Parse data from semi-structured text files
The C1TextParser library can parse text files such as HTML and plain text
Output formatted as JSON or objects
The extraction result can be formatted as JSON or an object instance from a custom class.
Three different types of extractors
The C1TextParser library supports three different extractors: Starts-After-Continues-Until, HTML, and Template-based.
Regular expression-based matching
Extraction can occur along matched regular expressions, after a matched word or phrase, or using a defined script.
Extract and Parse Text from PDF and Word Documents
Use C1TextParser along with other ComponentOne components to extract text from more file types. Use C1Word or C1PdfDocumentSource to extract text from Microsoft Word and PDF files that can then be parsed by C1TextParser.
The Starts-After-Continues-Until extractor is the simplest and the easiest to use.
- This extractor was designed with the purpose of extracting relevant text from a plain text source.
- To use it you must define two parameters: where the text starts and where it ends (or continues until).
- Essentially, it extracts all the text contained between the occurrences of two regular expressions.
The HTML Extractor is designed to help automate the process of extracting specific data from emails and other HTML-structured files. Automated emails, such as travel itineraries, tickets, and e-commerce receipts, typically follow a repeated structure that can be parsed using C1TextParser even if every email does not follow the exact same HTML structure. The HTML Extractor is similar to the template-based extractor; however it’s specialized for complex HTML documents by allowing unexpected characters within the markup.
The template-Based extractor is the most generic as it allows users to parse data structures following a declarative XML template. Since the template can be provided as a separate file, it allows users to provide both template and source from which to parse. The plain text source can contain many instances of the defined structure. All the text that does not match the template specification is simply ignored.

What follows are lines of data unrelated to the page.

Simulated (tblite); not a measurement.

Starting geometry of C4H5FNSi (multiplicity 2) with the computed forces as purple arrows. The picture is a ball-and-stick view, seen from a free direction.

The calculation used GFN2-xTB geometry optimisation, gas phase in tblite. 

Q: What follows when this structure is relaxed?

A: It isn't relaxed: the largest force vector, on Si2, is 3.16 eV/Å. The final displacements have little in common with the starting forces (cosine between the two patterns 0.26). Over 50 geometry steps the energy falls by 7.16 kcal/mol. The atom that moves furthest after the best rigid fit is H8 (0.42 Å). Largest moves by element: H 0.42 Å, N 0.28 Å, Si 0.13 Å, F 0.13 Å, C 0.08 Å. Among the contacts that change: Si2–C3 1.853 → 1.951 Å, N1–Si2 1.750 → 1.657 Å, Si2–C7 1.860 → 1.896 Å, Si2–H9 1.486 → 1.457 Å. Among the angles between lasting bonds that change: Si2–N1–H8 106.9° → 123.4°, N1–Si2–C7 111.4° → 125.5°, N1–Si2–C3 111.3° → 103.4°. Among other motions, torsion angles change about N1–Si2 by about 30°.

Extract Important Information from Emails
Emails are a very common source of data for certain segments of a company (such as sales and marketing), and often data extraction is done manually. Anytime you receive an email that has a similar repeated structure a parser can be useful. C1TextParser enables you to easily extract, store, and track this repeated type of data from emails. Once this data has been extracted it can be stored (to build a table of relevant records) or passed on to another destination. Examples of emails that can be easily parsed include:
- Invoices and order forms
- Leads from an email submission form
- Customer support and requests
- Ticket and travel reservation confirmations
Process Large Number of Resumes for Digital Analysis
Resumes are often formatted in a predictable manner that allows them to be easily read by a machine for parsing out important information. If a company has to deal with hundreds of resumes that would take too much time for humans to process, a text parsing service that first analyzes the resumes can help narrow the field or provide quick stats on the candidate pool by parsing out key requirements.